Average Acceleration Formula

Acceleration is defined as the rate of change of velocity. It is denoted by ‘a’ and is measured in the units of m/s2. For a particular interval, the average acceleration is defined as the change in velocity for that particular interval. Unlike acceleration, the average acceleration is calculated for a given interval.


Average acceleration is calculated by the following formula,

\(\begin{array}{l}Average\,Acceleration = \Delta{v}/\Delta{t}\end{array} \)

Here, Δ v is the change in velocity and Δ t is the total time over which the velocity is changing.
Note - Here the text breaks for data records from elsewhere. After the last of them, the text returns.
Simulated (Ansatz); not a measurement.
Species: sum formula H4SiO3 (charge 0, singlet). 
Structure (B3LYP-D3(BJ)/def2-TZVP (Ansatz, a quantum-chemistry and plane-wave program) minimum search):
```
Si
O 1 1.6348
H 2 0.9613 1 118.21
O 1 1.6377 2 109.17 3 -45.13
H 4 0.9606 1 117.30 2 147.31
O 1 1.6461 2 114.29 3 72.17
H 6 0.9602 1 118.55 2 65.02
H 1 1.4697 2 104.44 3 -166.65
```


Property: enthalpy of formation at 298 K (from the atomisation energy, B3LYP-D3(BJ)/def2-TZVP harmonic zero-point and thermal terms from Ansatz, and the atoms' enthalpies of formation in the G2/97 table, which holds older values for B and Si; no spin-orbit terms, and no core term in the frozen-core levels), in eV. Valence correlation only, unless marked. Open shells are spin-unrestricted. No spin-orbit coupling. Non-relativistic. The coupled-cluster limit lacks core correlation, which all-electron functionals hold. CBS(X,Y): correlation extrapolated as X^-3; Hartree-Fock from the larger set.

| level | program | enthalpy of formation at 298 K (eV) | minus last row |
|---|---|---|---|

\(\begin{array}{l}Average Acceleration = v_{f} – v_{i}/ t_{f} – t_{i}\end{array} \)

vf is the final velocity
vi is the initial velocity
ti is the initial time
tf is the final time

Also, if the object shows different velocities, such as v1, v2, v3…vn for different time intervals such as t1, t2, t3…t3 respectively, the average acceleration is calculated using the following formula,

\(\begin{array}{l}Average\,Acceleration = v_{1}+ v_{2}+ v_{3}+…..+v_{n}/ t_{1}+ t_{2}+ t_{3}+….+t_{n}\end{array} \)

Real-Life Example

If the velocity of a marble increases from 0 to 60 cm/s in 3 seconds, its average acceleration would be 20 cm/s2. Meaning that the marble’s velocity will go up by 20 cm/s each second.

Average acceleration Problems

Example 1: A bus accelerates with an initial velocity of 10 m/s for 5s then 20m/s for 4s finally for 15 m/s for 8s. What can be said about the average acceleration of the bus?

It is given that, the velocities of the bus at different time intervals is, v1 = 10 m/s, v2 = 20m/s, v3 = 15m/s
The time intervals for which the object possesses these velocities are t1 = 5s, t2 = 4s, t3 = 8s
Hence, over the interval, the total velocity can be given as the sum of these velocities.

\(\begin{array}{l}\Delta v = 10+20+15=45 \frac{m}{s}\end{array} \)

Similarly, the total time interval can be given as the sum of these intervals,

\(\begin{array}{l}\Delta t = t _{1}+ t_{2}+ t_{3}= 5+4+8 = 17s\end{array} \)

Using the above formula for average acceleration, we get,


\(\begin{array}{l}Average\,Acceleration = \Delta {v}/\Delta{t}\end{array} \)

\(\begin{array}{l}Average\,acceleration = \frac{45}{17} = 2.65 \frac{m}{s^{2}}\end{array} \)

Question 2: A sparrow, while going back to its nest accelerates to 6 m/s from 3 m/s in 5s. What can we say about its average acceleration?

Given: The initial velocity ,vi = 3m/s

              The final velocity, vf = 6m/s
              Total time for which the acceleration takes place, t = 5 s

\(\begin{array}{l}Average Acceleration = v_{f} – v_{i}/ t_{f} – t_{i}\end{array} \)

\(\begin{array}{l}Average acceleration = \frac{6-3}{5} = 0.6 \frac{m}{s^{2}}\end{array} \)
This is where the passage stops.